It was the largest evacuation effort in peacetime Australia at the time.
Helicopters whizzed back and forth plucking sodden, stranded residents out of Bundaberg in 2013.
About 5,000 people were forced to leave their homes after Tropical Cyclone Oswald swamped the city, four hours’ north of Brisbane.
In the years since, Australia has experienced dozens of flood events that have claimed lives and destroyed property.
Bundaberg residents fear if — or when — the next big one hits, little will have been done to protect their city.
“[People are scared] particularly when it looks like we’re going to have some heavy rain,” said Wallie Cochrane, a member of the Bundaberg Flood Protection Group (BFPG).
“It tends to wake people up a bit.”
Long road to construction
An almost $175 million levee has been on the drawing board for years, but after enquiries from the ABC, the 770-page concept engineering report was finally released to the public in March — almost five years to the day since it was handed to the state government.
Under the joint state and federally funded project, a 1.7-kilometre concrete wall would be built parallel to the southern bank of the Burnett River to protect 600 properties in the east, south and centre of town.
At community consultations in April, the state Minister for Housing, Local Government and Planning and Public Works, Meaghan Scanlon, said the levee would build community resilience.
“The levee means less damage, less clean-up and less disruption for Bundaberg households and businesses, reducing the financial and emotional toll of flooding events,” Ms Scanlon said.
Construction on the levee was due to begin at the end of this year, more than 11 years after the catastrophic flood, but that is now uncertain.
“Planning and design work as well as consultation with Bundaberg Regional Council and the community continues,” said a department spokesperson.
“Construction is forecast to commence upon completion of the design process.”
There are also growing concerns among the cash-strapped local council over who will foot the ongoing costs of the levee.
“The cost per annum to ratepayers would be in the order of 4 per cent rate increase for ratepayers of the region,” Mayor Helen Blackburn said.
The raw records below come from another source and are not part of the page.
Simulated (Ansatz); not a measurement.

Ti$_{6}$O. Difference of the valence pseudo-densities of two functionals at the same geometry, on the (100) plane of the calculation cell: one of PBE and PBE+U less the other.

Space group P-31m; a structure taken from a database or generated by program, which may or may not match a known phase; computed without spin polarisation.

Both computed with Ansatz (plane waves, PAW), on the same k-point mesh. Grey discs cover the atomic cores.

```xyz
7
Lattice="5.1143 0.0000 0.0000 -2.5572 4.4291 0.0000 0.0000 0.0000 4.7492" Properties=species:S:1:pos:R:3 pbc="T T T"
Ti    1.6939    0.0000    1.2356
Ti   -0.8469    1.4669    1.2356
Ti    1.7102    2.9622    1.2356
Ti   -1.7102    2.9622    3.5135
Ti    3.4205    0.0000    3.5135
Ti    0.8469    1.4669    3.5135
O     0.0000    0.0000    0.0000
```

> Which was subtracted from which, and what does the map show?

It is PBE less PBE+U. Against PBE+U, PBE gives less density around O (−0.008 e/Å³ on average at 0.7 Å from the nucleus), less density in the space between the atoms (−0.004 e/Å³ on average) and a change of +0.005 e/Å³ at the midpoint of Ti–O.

“We, as a council, moved a motion to accept the asset ownership on the condition that all costs … including stamp duty, maintenance, life-cycle replacement and future upgrade or disposal of the asset are to be funded by the Queensland government.”
‘Bleed it out of the system’
The ambitious proposal would potentially leave thousands of other homes and businesses vulnerable in North Bundaberg, one of the hardest hit zones in the 2013 record-breaking floods.
Authorities have been working on the best evacuation plan for people in the north, but that also hasn’t progressed.
Sid McKeown watched his home flood in 2013, but he will find himself on the “wrong side” of the proposed levee wall.
Unhappy with what they say is inaction from all levels of government, Mr McKeown and a dozen other locals formed their own Bundaberg Flood Protection Group.
“[We] believe we have the real solutions for the Bundaberg community, and by that I mean the wider Bundaberg community, not the 600 houses and businesses that [governments] keep talking about,” he said.
It has spent the past few years lobbying for its own alternative flood mitigation plan that utilises historical flood plains.
“We’re simply saying let’s just open the water up where it used to go,” said fellow member Wallie Cochrane.
Since European settlement in Bundaberg in the 1800s, the flood plains surrounding the Burnett River have been used as agricultural fields and, more recently, housing development.
The group’s idea aims to “reinstate, restore and reconfigure” them by cutting into the riverbank, opening historical flood chutes.
“If you can get the early water and bleed it out of the system as the flood is developing, we think that’s a far more logical way of doing it,” Mr Cochrane said.
Not engineers or hydrologists
The state member for Bundaberg, Tom Smith, said the community group did not have engineering or hydrological expertise.
Mr Smith said the chief engineer who helped design the levee had already explained to the group why North Bundaberg would not be negatively impacted by a levee.
James Cook University professor of geoscience Jonathan Nott said the idea of using flood plains should not be dismissed too quickly.
“I think it’s worthwhile to be able to investigate that, and at least have a look at that, and see if it would help reduce the size of very large floods impacting upon the residents of North Bundaberg,” he said.
Professor Nott said climate change was a glaring omission from the concept engineering report.
“In terms of rainfall events and flooding, the risk of these events is increasing year by year,” he said.
Professor Nott said using data from previous floods to model for future events was determining a risk that was already in the past.
“That’s not even the current day risk, and nor will it be the risk for the future,” he said.